Wednesday, January 8, 2025

Standing Up to Washington by J. F. Kelly, Jr.

A commentary by J. F. Kelly, Jr.

Everyone knows that border security in this country is a joke. The southern border is a giant portal through which drug and human smugglers move their illegal cargo almost at will. These operations have become profitable business for Mexican criminals and the Mexican government is unwilling to stop them. So, for that matter, is Washington.

Our federal government simply hasn’t the will to do what is necessary to secure our border for fear of alienating Hispanic voters and being branded as racist. It, therefore, confines its efforts to talk of immigration overhaul and the occasional well-publicized raid on U.S. businesses that are thought to knowingly hire illegals. These enforcement efforts take place mostly in the interior, far from the border, inconveniencing U.S. citizens when the principal focus should be the border itself. Enforcement efforts are hampered by excessive political correctness and avoidance of racial profiling which almost ensures failure.

Many of our southern border areas have become virtual war zones where violent crime abounds. Ranchers, farmers and other residents of these once-peaceful lands routinely have their property trashed, vandalized and stolen. Local law enforcement to date has been largely powerless to confront this problem because immigration enforcement is a responsibility of the federal government. But the federal government has utterly failed to discharge this responsibility, to the detriment of public safety.

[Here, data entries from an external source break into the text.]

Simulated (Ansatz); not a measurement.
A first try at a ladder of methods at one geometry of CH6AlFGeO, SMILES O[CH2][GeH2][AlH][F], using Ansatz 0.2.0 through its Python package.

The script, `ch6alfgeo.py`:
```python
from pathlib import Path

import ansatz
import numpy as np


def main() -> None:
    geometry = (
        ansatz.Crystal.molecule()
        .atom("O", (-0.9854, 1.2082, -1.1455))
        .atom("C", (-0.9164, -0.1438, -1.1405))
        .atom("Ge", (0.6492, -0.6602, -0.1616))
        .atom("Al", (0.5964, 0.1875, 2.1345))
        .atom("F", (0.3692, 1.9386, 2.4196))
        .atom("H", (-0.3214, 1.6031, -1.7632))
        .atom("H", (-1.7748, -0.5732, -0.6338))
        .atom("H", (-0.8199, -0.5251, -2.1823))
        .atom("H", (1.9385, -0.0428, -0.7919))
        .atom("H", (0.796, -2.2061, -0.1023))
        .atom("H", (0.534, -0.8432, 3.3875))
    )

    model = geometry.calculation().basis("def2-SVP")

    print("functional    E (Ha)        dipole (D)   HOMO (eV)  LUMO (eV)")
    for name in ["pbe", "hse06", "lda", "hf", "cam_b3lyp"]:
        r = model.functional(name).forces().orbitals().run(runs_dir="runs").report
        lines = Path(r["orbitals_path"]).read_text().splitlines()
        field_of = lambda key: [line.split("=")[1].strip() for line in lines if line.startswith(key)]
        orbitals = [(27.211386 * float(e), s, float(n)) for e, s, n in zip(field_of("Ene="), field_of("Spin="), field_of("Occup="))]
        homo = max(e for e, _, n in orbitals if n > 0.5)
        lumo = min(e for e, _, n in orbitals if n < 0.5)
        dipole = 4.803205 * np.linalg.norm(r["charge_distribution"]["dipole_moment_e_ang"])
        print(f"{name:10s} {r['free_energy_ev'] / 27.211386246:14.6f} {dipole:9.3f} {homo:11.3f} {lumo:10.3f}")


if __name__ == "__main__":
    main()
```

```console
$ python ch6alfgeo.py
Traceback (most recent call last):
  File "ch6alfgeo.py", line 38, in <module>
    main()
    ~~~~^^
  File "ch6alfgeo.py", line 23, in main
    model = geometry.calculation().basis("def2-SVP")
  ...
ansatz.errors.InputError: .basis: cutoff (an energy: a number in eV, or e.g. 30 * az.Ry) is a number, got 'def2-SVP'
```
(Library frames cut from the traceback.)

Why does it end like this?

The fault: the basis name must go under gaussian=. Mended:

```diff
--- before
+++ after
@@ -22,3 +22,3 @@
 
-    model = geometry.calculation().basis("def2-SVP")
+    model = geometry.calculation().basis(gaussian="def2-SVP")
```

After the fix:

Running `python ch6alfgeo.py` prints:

The principal agency responsible for border security is the U.S. Border Patrol. It is unsuited, undermanned and under equipped for this critical mission. Its occasional busts and seizures are reminiscent of the victories we achieved on our way to losing the Vietnam War. If the federal government were serious about stopping the drug and human smuggling, it would militarize the border. Almost any other country would. If a nation cannot control its borders, it cannot adequately protect its citizens, which is its prime responsibility.

Former presidents Bill Clinton and George W. Bush, during whose administrations illegal immigration soared, deserve the principal blame for allowing the situation to get out of control, but it’s too late for blame. It’s now President Barack Obama’s problem. His response is to urge an immigration overhaul which provides a path to citizenship for those who entered illegally and who would presumably become reliable Democrats. Opponents consider this a form of amnesty.

Since Operation Gatekeeper pushed illegal border crossers away from the San Diego region, toward the remote desert areas to the east, Arizona has borne the brunt of the influx and the associated crime it brings. Arizonans demanded help from Washington but got little. They have finally had enough. Despite warnings from the president himself, Arizona’s legislature passed the nation’s toughest anti-illegal-immigration law, making it a state crime to be in the country illegally. Gov. Jan Brewer, refusing to be intimidated by presidential bluster, signed the measure into law. She did so, she said, because of Washington’s failure to act. “Decades of inaction and misguided policy have created a dangerous and unacceptable situation,” she was quoted as saying. Brava, Gov. Brewer!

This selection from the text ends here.